Category Archives: books

Book signing March 16, Hutchinson, Kansas

On Thursday, March 16, 2017 from 6:00 to 8:00 p.m., the Bookends Bookstore at 123 N. Main St. in Hutchinson, Kansas, will host a book signing for McPherson author, Jeanne Jacoby Smith. Entitled, “Refugees! A Family’s Search for Freedom and a Church That Helped Them Find It“, Smith’s book is an actual account of her church’s experiences while resettling refugees of war. In story format, the author leads readers through the process, from meeting the refugees at the airport to their final goodbye when they were reunited with relatives, who were resettled 2,000 miles away.

“Your suggestions are excellent”

“I finished your book and found it very gripping.  I couldn’t put it down after starting.

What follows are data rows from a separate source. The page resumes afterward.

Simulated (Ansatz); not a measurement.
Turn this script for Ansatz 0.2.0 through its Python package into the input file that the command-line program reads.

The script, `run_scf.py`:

“This book had the same effect on me as a movie I used in school concerning immigrants from Mexico coming to the US and trying to survive on their own.  Thanks for showing the plight of people trying to adjust to a different culture.

“Your suggestions at the end of the book are excellent for any newcomer to the US.”

David S., Lebanon, Pennsylvania

A New Year’s Endorsement

“This is a wonderful journal of the resettlement of a refugee family in America and the lessons learned that undergird continued resettlement of persons from war torn countries. Bless you, Jeanne Smith, for standing with the world’s refugees reminding us that we can see them as God’s children. What a wonderful book to give at Christmas in honor of the Holy Family who were refugees.”

— by a purchaser of the book: Sharon F.

Refugees!

Escape from Viet Nam
Cover of “Refugees!” by Jeanne Jacoby Smith (artwork by Mary Jacoby).

A word from the author: Jeanne Jacoby Smith

At long last after months of typing, editing, and revising my book, “Refugees! A Family’s Search for Freedom and a Church That Helped Them Find It”, is finally online. Check www.amazon.com to get your copy today.

About the Book

What would you do if soldiers broke into your home and held your family hostage? How would you react if your children were screaming, “Mama, Papa, help me!”? Where would you hide if you wended your way through the forest, only to find hucksters nestled in the bush, ready to rob and kill you?

In March of 2014, Antonio Guterres, the United Nations’ High Commissioner of Refugees, stunned the world with his bold statement: That 60 million people, the greatest number in human history, were fleeing the lands of their birth and crying out for a country to call home. Thus, history echoes the refugees’ stories in every generation.

The 21st century is no exception.

In this spirit, ‘Refugees! A Family’s Search for Freedom and a Church That Helped Them Find It’ recounts the story of ‘Every Refugee’ down through the ages. Cases, in point:

  • Moses leading the children of Israel across the Red Sea to the Promised Land.
  • Mary and Joseph fleeing with Jesus to escape King Herod’s henchmen.
  • When Hitler’s thunder reigned down upon Europe, refugees by the millions fled to receiving countries.

“Refugees! A Family’s Search for Freedom. . .” is a day-by-day account of our church’s experience resettling refugees in America. From meeting the family at the airport to setting up an apartment, from teaching them English to finding the head of the household a job, this book recounts one church’s story of successfully orchestrating a resettlement in America.

In the months that followed, as our refugees became fluent in English, we learned their story of escape. It burst our schema beyond imagination. Afloat on the South China Sea for many days, they were salvaged by the United Nations.

By the time their resettlement drew to a close, not only their lives were restored, but our church was transformed, as well. The refugees’ presence among us opened our members’ hearts to the plight of ‘the other’. When they met us at the airport, we were strangers who babbled a language they couldn’t comprehend. By the time our sponsorship drew to a close, they were one with our church family.

As this book goes to press in 2016, the numbers of forcibly displaced persons worldwide has soared to 60 million. Half of these are children. The need for sponsors today is greater than at any time in recorded history.

It is my deepest desire that our church’s story will inspire your house of worship to open its doors to ‘the least of these’, the refugees, who are crying out for a country.